What is an Enrolled Agent?

Raise your hand if you love the IRS. Hand not raised? It’s not surprising that many people loath and fear the IRS. Tax laws are so complicated and preparing income tax returns, paying taxes, and understanding everything involved can be very confusing. Being audited by the IRS is an individual or companies biggest fear when it comes to taxes. No one wants to have to give back money or pay additional penalties, or worse yet, go to jail.

When an individual needs representation against the IRS in cases of audits or appeals, they might turn to an enrolled agent for assistance.

Enrolled Agents

Enrolled agents are individuals who are considered tax professionals and have been authorized by the US Department of Treasury to represent tax payers in audits and appeals by the IRS. Enrolled agents are licensed to practice in areas of tax and finance, and are authorized to serve the public in tax matters. They are unrestricted in which clients they can represent or what types of cases they want to handle.

Becoming an Enrolled Agent

It’s fairly easy to become an enrolled agent, although the preparation can be daunting.

An individual must take an exam regarding tax codes or have worked at the IRS for five years in the area of tax regulations. Individuals who become enrolled agents are subject to a background check and must comply with IRS ethical standards. Enrolled agents can be either self employed or work for a tax or accounting firm.

There are preparation classes online that individuals can take and practice tests available before one takes the official test. Colleges and large tax firms also offer classes that teach tax law to individuals looking to become enrolled agents.

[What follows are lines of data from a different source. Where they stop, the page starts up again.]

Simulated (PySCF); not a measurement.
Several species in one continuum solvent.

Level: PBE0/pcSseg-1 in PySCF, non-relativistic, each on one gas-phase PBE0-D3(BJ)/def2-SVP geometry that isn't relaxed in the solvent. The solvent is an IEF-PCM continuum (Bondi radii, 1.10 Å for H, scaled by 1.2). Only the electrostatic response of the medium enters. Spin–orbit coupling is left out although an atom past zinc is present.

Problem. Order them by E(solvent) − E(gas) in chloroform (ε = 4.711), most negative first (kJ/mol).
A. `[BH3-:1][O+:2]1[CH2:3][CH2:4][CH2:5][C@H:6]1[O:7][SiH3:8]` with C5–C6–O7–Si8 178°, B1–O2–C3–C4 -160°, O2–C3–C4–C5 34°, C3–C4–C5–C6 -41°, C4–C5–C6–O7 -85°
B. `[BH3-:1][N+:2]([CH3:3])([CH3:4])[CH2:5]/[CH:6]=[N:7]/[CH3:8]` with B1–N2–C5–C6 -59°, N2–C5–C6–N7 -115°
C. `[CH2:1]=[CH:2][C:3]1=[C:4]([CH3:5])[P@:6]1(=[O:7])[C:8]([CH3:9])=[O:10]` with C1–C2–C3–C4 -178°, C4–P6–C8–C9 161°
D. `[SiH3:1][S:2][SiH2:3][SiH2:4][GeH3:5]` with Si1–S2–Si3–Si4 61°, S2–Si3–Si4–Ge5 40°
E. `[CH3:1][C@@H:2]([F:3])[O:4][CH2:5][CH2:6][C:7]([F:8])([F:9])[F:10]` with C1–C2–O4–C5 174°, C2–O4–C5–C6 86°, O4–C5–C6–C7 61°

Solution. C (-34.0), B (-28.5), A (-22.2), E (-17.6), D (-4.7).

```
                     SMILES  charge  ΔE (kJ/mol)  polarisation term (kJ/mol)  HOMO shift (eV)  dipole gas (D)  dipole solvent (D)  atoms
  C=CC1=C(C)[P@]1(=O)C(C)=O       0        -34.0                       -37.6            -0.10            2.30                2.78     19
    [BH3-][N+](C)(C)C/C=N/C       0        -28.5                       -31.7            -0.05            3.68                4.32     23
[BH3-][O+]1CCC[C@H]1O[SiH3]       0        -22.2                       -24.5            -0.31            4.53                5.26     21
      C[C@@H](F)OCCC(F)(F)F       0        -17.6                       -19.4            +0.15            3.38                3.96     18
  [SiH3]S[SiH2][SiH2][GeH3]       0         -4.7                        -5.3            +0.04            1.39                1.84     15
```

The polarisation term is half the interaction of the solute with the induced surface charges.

Enrolled agents are expected to keep abreast of all current tax laws, therefor are required to take additional courses from time to time.

Finding an Enrolled Agent

If you need the assistance of an enrolled agent, you can search the National Association of Enrolled Agents which has over 11,000 members. You can also use online directories or the phone book and search under tax preparation.

Choose an enrolled agent who is local to you and well qualified. You can determine this by asking for references and current credentials. While an enrolled agent doesn’t have to join the National Association of Enrolled Agents, it is useful and beneficial to start looking for one who has.